Second, memorials do not change… but we do.
Who is to say today that these people praised on plaques and statues are the ones who best belong at the heart of Manhattan? Who is to say that there is not someone we admire more — or that we still admire these people at all? Who is to say today what we will think about September 11th in 50 or 500 years?
Memorials are permanent. They cannot be edited as we change our minds, gain a new perspective, or find a new context for the person or event who is being remembered.
Unless you are a deposed dictator now relegated to scrap metal or an amusement park, once you are cast in bronze, you and your memory are frozen… forever.
And so how should we build our memorial to September 11th?
New York’s Lower Manhattan Redevelopment Corporation — which is doing an admirable job planning the rebuilding of the city after its devastation — just released its at the World Trade Center, a process that starts this spring. Its mission statement “contrasts the darkest depths of humanity and the bright light of human compassion and bravery. Remember, respect, recognize and inspire are its essential guiding themes.”
These are good rules, but incomplete.
Look at the people who flock to the site of the attacks every day. Yes, they bring their cameras and souvenirs, but they also bring their own sorrow and fear and concern and pride. Any memorial should allow us to bring what we want to it.
That is why I so liked the Tribute in Lights last year: It was majestic and bigger than life and not made of stone or steel; it was just light and we could see in it what we chose to see.

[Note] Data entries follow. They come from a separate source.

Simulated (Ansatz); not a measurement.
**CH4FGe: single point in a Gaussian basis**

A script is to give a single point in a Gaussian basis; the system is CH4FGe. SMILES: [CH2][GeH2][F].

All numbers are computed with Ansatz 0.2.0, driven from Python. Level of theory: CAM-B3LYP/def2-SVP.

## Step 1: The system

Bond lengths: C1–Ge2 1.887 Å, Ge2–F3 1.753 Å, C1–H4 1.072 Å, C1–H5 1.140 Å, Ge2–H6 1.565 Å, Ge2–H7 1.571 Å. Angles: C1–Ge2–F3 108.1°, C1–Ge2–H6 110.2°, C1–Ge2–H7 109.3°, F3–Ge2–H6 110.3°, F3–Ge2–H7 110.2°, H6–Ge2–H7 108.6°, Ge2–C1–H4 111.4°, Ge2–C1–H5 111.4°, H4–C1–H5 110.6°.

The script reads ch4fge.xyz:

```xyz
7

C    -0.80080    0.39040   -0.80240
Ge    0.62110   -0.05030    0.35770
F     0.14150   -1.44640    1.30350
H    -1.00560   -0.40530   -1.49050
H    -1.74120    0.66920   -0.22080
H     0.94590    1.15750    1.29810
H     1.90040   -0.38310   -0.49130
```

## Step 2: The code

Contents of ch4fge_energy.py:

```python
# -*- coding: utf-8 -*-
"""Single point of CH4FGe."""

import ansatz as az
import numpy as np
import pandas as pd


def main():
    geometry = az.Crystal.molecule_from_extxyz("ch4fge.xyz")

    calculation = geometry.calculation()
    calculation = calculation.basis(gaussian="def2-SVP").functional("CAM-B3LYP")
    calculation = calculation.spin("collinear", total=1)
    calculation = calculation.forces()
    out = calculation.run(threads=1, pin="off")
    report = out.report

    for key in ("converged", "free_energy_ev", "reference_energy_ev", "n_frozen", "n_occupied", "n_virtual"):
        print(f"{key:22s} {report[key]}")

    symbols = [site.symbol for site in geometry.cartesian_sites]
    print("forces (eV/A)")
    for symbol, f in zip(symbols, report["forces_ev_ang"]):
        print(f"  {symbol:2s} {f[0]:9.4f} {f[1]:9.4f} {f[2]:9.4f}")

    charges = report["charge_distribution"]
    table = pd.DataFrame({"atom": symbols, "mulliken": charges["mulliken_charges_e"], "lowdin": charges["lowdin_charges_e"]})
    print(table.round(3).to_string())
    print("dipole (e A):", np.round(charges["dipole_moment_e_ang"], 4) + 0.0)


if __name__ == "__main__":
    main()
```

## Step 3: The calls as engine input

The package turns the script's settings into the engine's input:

Look at these people and note also their need to leave their own tributes at the site. The memorial to September 11th should be interactive. It should allow people to leave not only things but also their thoughts — their memories, words, prayers, tributes, and hopes and their changing perspective through the years. All of this can be recorded and preserved and shared digitally. The memorial will be all the richer for this. It will be the memorial we create.
Our memorial should change and grow with us. It should not — it must not — be cold and dead, for that is the best description of those blocks today. No, the best memorial to September 11th, the most appropriate memorial for our time and times to come, will be a living memorial.